Campaigns

You can set up and run campaigns with multiple datasets/configurations using the campaign folders

cd $MERGE_UTILS_DIR
cd campaigns
mkdir <campaign_name>
source setup_campaign.sh <campaign_name>
cd <campaign_name>

the directory name will be stored in $CAMPAIGN and the full directory path will be in $CAMPAIGN_DIR

In that directory you need to make a csv file $CAMPAIGN.csv that stores tagged rows for each dataset you want to run over.

TAG,CONFIG,CAMPAIGN,NAMESPACE,BATCH,DATASET

  • TAG is a unique tag for this run - if you put TEST in the tag, jobs will run interactively.

  • CONFIG is the merge yaml or json override of defaults. Should have the same name as the fcl file if using lar.

  • CAMPAIGN is the campaign

  • NAMESPACE is the output namespace (‘usertests’)

  • BATCH is how many input files are sent to the merger at once - for production batches of 2000-5000 are good.

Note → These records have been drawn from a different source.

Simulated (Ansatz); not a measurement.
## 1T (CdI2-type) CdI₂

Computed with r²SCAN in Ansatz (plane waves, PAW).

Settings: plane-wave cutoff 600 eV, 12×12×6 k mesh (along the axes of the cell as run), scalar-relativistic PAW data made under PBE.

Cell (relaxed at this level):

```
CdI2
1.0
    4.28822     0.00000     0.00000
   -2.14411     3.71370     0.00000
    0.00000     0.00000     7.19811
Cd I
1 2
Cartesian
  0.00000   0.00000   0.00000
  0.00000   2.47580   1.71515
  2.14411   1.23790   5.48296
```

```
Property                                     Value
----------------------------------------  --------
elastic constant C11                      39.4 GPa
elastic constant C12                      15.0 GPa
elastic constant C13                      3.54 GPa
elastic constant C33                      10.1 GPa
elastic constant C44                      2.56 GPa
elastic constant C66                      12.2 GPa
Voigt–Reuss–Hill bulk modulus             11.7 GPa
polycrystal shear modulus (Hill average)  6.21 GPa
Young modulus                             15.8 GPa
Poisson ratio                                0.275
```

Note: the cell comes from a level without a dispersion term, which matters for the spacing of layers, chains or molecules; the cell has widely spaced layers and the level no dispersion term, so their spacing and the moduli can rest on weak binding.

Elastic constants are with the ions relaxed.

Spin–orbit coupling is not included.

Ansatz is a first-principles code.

  • DATASET the metacat dataset you want to run over. Generally should be official

production scripts

The production scripts are in src/prod_utils

when you run the setup_campaign.sh script it should be added to your path.

  • build_jobs.py this takes the original csv file, figures out how many files you will be running over and produces <jobs csv>

  • make_pass1.py <tag> makes a script that submits the pass1 jobs for <tag>

utilities

  • get_tasks.py internal utility that scripts use to match tag with tasks

  • pass1_check.py

  • pass1_summary.py

  • workflow_check.py

  • make_safe_query.py

sequence of actions

  1. Make your campaign directory

internally it does adds the production utils to your path

export PYTHONPATH=$MERGE_UTILS_DIR/src/prod_utils:$PYTHONPATH
  1. Set up your base csv file $CAMPAIGN.csv based on examples. Each row should reference a yaml file which contains the correct fcl file. Rows can share yaml files if you are running the same config on different datasets.

  2. use it to build the by doing metacat queries.

Each campaign directory should have a unique csv with the same suffix.

python -m build_jobs

makes $CAMPAIGN_jobs.csv

  1. you can then use this to generate sub-campaigns for each fcl file

python -m make_pass1 <tag>

will make a long list of potential merge submissions, each of which has length --limit and skips by --skip

those merge submission commands are stored in <TAG.sh> so you can use them later.

This is what they look like:

merge    -l -vv -c /Users/schellma/Dropbox/merge-utils/campaigns/trigprim-2026-03/triggerana_tree_1x2x2_simpleThr_production.yaml --skip=0 --limit=2  --tag="TEST-TRGSIM_CC_v1" dataset fardet-hd:fardet-hd__trg_mc_2025a__detector-simulated__v10_06_00d01__detsim_dune10kt_1x2x2_notpcsigproc__prodmarley_nue_flat_cc_dune10kt_1x2x2__out1__v1_official > TEST-TRGSIM_CC_v1_20260321T161849_0.log 2>&1
  • -l means run locally (remove to run as batch)

  • --retry this checks every single file to see if it is a duplicate. Not done by default

  • -vv means run verbose

  • -c points to the config gile

  • --skip skips n input files

  • --limit limits the # of files

  • --tag should be a unique tag for this workflow - you use this to check for duplicates and make the final merged file dataset

  • dataset (could also be query or list) specifies what you will run over

Have set this up to write to log files.

  1. run some of those merge scripts.

the merge scripts will check your metadata for validity and set up jobscripts to run locally or through justIn.

The last 2-3 lines of the merge scripts have the actual submission commands.